SULEKHA: A SWADESHI INK FLOWS AGAIN
The New Indian Express|August 03, 2024
It was one of the earliest fountain pen inks made in India. Bengal's labour militancy forced the company shut in 1991. There is a colourful revival on now
BIBEK DEBROY
SULEKHA: A SWADESHI INK FLOWS AGAIN

RECENTLY, I went on a visit to Kolkata and rediscovered Sulekha. Depending on which part of India you grew up in, at one point, Sulekha was a household name. Those were the days of fountain pens and ink. Who cares about fountain pens today? In this electronic world, writing is fast dying out. To the extent that writing on paper remains, but writing instruments mean ballpoint and gel pens. Fountain pens have a whiff of nostalgia about them. But rarely do people use them.

While that statement is generally true, some fountain pen connoisseurs and aficionados still remain. There is a market, limited though it is, for fountain pens and ink. Who caters to that market? What fountain pen ink do people buy? Depending on taste—Pilot, Waterman, Lamy, Mont Blanc, Sailor, Diamine, Noodlers and so on. (Sheaffer is now Indian, having been acquired by William Penn.)
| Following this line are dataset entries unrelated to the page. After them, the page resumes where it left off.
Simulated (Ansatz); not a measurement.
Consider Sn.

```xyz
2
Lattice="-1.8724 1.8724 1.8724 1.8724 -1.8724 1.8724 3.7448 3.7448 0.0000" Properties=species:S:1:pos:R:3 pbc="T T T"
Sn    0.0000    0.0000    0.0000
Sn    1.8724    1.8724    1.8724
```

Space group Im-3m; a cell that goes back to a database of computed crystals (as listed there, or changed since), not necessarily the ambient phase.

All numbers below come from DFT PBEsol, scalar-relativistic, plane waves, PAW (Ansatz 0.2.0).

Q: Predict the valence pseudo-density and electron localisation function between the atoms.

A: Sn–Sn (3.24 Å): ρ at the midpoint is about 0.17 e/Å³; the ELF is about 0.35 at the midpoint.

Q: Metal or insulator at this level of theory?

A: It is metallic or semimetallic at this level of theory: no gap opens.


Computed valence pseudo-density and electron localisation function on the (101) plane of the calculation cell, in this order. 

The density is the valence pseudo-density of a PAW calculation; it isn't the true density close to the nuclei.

What is a fountain pen? Unlike dip pens of the past, a fountain pen possesses an internal reservoir of ink. You don't need to dip the pen into an ink pot. Once upon a time, fountain pens needed 'eye-droppers'. (They are still available.) You use a dropper to directly fill ink into the barrel. Smudges in pockets and inky fingers are associated with such eye-droppers. These days, it is either a cartridge or a convertor. A cartridge is plug-and-play and is often proprietary, not interchangeable between one pen and another. With a cartridge, there is no choice over the ink. One is stuck with whatever the cartridge-maker provides. That's the reason many people prefer converters, where the ink goes into a tube-like gadget.